Example 2 I often use notepad to store temporary information I don't wish to retain for longer than a few moments. Auto-save would force me to clean up a mess of these files for no good reason.
Example 3 If I document an issue with one of my subordinates, I prefer to type it as my handwriting is not very neat. If I use a word processor, our HR section only wants paper, and doesn't want me to save the document anywhere. If I save the document, then the whole computer (or network) is open for discovery in case of a grievance.
Example 4 Often, when copying formatted data from one source to another, I will copy the data to notepad to strip all formatting, the copy it again to paste into the target document. I don't want that information to be saved.
Mac only has a 15% market share in USA. Of those 15%, only a small portion has OS X Lion, which is where auto-save was introduced. So there are a very few people that will be comfortable with auto-save. Regardless of whether auto-save is a good feature or not, it is not a popular feature. Most non-Lion users will find it strange. The ubiquity of a feature is all that matters in UI design. Things that may have good intent, but are out of the blue, may confuse users.
I, for one, have been using Windows my whole life. I've used Mac occasionally, and I've been uncomfortable with Mac auto-saving in other cases. You know how when you configure preferences on any program, there's no save button on Mac? I always find my self wondering whether my changes will be erased when I close that preference window. On Microsoft Windows, however, preference windows usually have an apply and save button. This makes it dead clear whether my changes will be saved or wiped out when I hit X or cancel.
Again, I'm not arguing about the virtue of auto-save. I'm just pointing out that it's avant-garde and may not be ready for mainstream user interfaces. Aza Raskin, the lead UI designer of Firefox, said that the only reason people find the iPhone intuitive is because Apple has spent millions on advertising. Nearly everyone has seen commercials of people using the iPhone. Now, I don't see Apple doing the same marketing push for Lion's auto-save. They've only posted video tutorials on their website, which only a small number of people have seen. Unless Apple does more marketing, and more companies rip off Lion like how nearly every cell phone company ripped off iPhone, I don't see this auto-save feature catching on.

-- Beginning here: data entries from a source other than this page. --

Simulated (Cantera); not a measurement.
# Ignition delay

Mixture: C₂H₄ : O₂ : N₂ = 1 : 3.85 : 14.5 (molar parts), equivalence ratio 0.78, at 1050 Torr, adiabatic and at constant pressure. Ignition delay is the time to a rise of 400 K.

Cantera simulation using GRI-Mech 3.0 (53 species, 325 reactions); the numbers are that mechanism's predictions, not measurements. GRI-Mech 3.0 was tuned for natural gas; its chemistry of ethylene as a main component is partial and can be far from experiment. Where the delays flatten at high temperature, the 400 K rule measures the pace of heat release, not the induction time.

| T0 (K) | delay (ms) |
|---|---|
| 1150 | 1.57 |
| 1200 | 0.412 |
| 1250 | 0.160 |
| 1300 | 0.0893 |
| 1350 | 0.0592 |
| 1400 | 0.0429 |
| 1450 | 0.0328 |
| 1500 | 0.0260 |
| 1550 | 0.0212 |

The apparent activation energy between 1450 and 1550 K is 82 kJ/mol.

Version control is definitely the key as long as the presentation of the versions (timestamped) is clear to the end user. So the question is, how useful would it be to record every micro change as a document history? Well, that depends on whether the you are looking at changes within a session or outside of a session. So the presentation of history should take this into account.
Interestingly we have been doing this for years, but it has been cloaked as a different experience. That is, undo vs save.
When looking within a session, the user will most likely want to go back versions at a micro level - that is every detailed change. This exactly the same as using undo with undo history. The difference here is that with autosave, the session is the complete period the document has been open. With undo, the session is defined as the period since the last save. As long as a user can see what changes they have made within the session they should be able to undo the changes to the point in time they desire.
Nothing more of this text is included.